When does integrating the Heat kernel give you the Poisson Kernel? Let $u(t,x)$ be Green's function of the heat equation and let $v(x)$ be Greens function of the Laplacian. Over what domains do we have $\int_0^{\infty}u(t,x) \,dt= v(x)$?
I'm trying to find a standard reference for this.
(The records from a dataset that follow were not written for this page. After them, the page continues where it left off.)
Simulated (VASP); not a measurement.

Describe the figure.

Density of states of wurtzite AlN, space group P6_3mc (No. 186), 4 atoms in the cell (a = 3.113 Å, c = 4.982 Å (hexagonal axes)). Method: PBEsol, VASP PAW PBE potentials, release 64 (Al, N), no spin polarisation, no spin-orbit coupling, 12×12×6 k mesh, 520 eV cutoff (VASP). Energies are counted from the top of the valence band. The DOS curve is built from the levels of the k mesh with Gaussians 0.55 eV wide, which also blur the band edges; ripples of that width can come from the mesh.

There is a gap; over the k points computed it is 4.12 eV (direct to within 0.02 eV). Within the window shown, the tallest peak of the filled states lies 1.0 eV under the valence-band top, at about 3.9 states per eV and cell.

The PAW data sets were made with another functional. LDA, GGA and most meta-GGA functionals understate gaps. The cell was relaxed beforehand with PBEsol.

There's two things I'm looking at.  One is bounded domain vs unbounded domains and one is the dimension of $\mathbb{R}^n$
 A: In dimensions $n<3$ the integral
$$
v(x,y)=\int_0^\infty \frac{1}{(4\pi t)^{n/2}}\exp\Big(-\frac{|x-y|^2}{4t}\Big)\,dt
$$
is divergent. The only reference I can offer quickly is [1] p. 111. For $n\ge 3$ this integral is Green's function for the whole domain $\mathbb R^n\,,$ that is $v(x,y)$ vanishes at infinity and is a fundamental solution for the Poisson equation
$\Delta f=-\rho\,$ that is:
$$
\Delta_x v(x,y)=-\varepsilon_y(x)\,.
$$
For $n=1,2$ the situation is not totally hopeless when one considers instead of the Green function the Resolvent [2]:
$$
R(x,y,\lambda)=\int_0^\infty e^{-\lambda t}\frac{1}{(4\pi t)^{n/2}}\exp\Big(-\frac{|x-y|^2}{4t}\Big)\,dt\,.
$$
This is finite for all $\lambda>0$ and in all dimensions. It yields the fundamental solution for the equation
$$
\Delta f-\lambda f=-\rho\,.
$$
and for the whole domain $\mathbb R^n.$
For other domains I only remember that Green functions may exist but are sometimes  hard to find. Let's first see what you think about the above.
[1] Ch. Berg, G. Forst, Potential Theory on Locally Compact Abelian Groups. Springer-Verlag Berlin Heidelberg New York 1975.
[2] R.L. Schilling, L. Partzsch, Brownian Motion. An Introduction to Stochastic Processes. de Gruyter Graduate, Berlin 2012.